Exhibit 5.1
July 2, 2021
Ring Energy Inc.
1725 Hughes Landing Boulevard
Suite 900
The Woodlands, TX 77380
Re: Registration Statement on Form S-8
Ladies and Gentlemen:
We have acted as special Nevada counsel to Ring Energy Inc., a Nevada corporation (the “Company”), in connection with the Company’s filing of a registration statement on Form S-8 (the “Registration Statement”) with the Securities and Exchange Commission (the “Commission”) under the Securities Act of 1933, as amended (the “Act”), for the registration of 9,558,845 shares of the Company’s common stock (the “Shares”) issuable under the Ring Energy, Inc. 2021 Omnibus Incentive Plan (the “Plan”). Capitalized terms used but not defined herein have the respective meanings assigned to them in the Plan.
This letter is being furnished pursuant to Item 8 of Form S-8 and Item 601(b)(5)(i) of Regulation S-K, as promulgated by the Commission.
For the purpose of rendering our opinion set forth herein, we have examined and relied on (i) an Officer’s Certificate (with Exhibits), dated as of June 30, 2021 (the “Officer’s Certificate”), executed by the Chief Financial Officer of the Company; (ii) the articles of incorporation (as amended) and amended and restated bylaws of the Company, certified by the Chief Financial Officer of the Company as of June 30, 2021; (iii) the Registration Statement, as furnished to us by the Company (excluding items incorporated therein by reference); (iv) the Plan, as set forth in the Company’s proxy statement filed with the Commission on April 22, 2021, and certified by the Chief Financial Officer of the Company as of June 30, 2021; and (v) such other records and documents as we considered appropriate.
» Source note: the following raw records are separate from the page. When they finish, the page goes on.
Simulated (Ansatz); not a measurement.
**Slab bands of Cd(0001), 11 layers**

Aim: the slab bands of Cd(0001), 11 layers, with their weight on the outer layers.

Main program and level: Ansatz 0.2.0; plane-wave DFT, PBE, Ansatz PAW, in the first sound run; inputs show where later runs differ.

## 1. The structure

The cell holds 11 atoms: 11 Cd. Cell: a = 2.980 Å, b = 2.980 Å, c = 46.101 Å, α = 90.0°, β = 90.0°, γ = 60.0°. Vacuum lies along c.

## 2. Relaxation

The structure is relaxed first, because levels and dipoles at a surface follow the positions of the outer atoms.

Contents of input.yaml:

We have assumed (A) the genuineness of all signatures on documents submitted to us; (B) the legal capacity of all natural persons executing all relevant documents; (C) the accuracy and completeness of all corporate records provided to us by the Company and all public records reviewed by us; (D) the veracity as of the date of this letter of the certificates, records, documents and other instruments furnished to us even if signed or issued on an earlier date (although, with your permission, we have not independently verified the statements made therein nor have we investigated the basis for the representations contained therein); (E) the conformity to the originals of all documents submitted to us as copies; (F) no changes in applicable law between the date of this letter and the date of the events that are the subject of this letter; (G) the effectiveness of the Plan as set forth in the proxy statement referenced above; and (H) the Shares when issued under the Plan, together with the number of other shares of the Company’s common stock then outstanding, will not exceed 150,000,000.
Ring Energy Inc.
July 2, 2021
Page 2
Based on our review and subject to the assumptions, qualifications and limitations set forth herein, we are of the opinion that the Shares have been duly authorized, and if and when (i) the Registration Statement is effective under the Act and (ii) the Shares are issued in accordance with the Plan and the Registration Statement (as effective under the Act) (A) as consideration for the achievement of the Performance Goals or other applicable criteria established by the Company pursuant to the Plan (in the case of Awards consisting of Restricted Shares, Restricted Stock Units payable in Shares, or Other Share Based Awards payable in Shares) or (B) when paid for in full in accordance with the terms of the Plan (in the case of Shares issued pursuant to the exercise of Options), the Shares will be legally issued, fully paid and non-assessable.
We are licensed to practice law in the State of Nevada and the opinion set forth herein is expressly limited to the laws of the State of Nevada, including all applicable provisions of Nevada statutes and the Constitution of the State of Nevada and published decisions of Nevada courts interpreting those provisions. No opinion is given or implied regarding federal law or the laws of any jurisdiction other than the laws of the State of Nevada as currently in effect.
This letter is being delivered to the Company in connection with the Company’s filing of the Registration Statement with the Commission and may not be used or relied upon for any other purpose.
We consent to the filing of this letter as an exhibit to the Registration Statement. In giving this consent, we do not admit that we are within the category of persons whose consent is required under the Act or the rules and regulations of the Commission promulgated under the Act.
Our opinion herein is rendered as of the date of this letter, and we disclaim any obligation to advise you of facts, circumstances, events or developments that hereafter may come to our attention and that may alter, affect or modify such opinion. Our opinion is expressly limited to the matters set forth above, and we render no opinion, by implication or otherwise, as to any other matters relating to the Company, the Shares, any securities other than the Shares, or the Plan.
This letter is issued in the State of Nevada and by issuing this letter, we shall not be deemed transacting business in any other state. Furthermore, in issuing this letter to you, we do not consent to the jurisdiction of any state or local governmental authority other than the State of Nevada.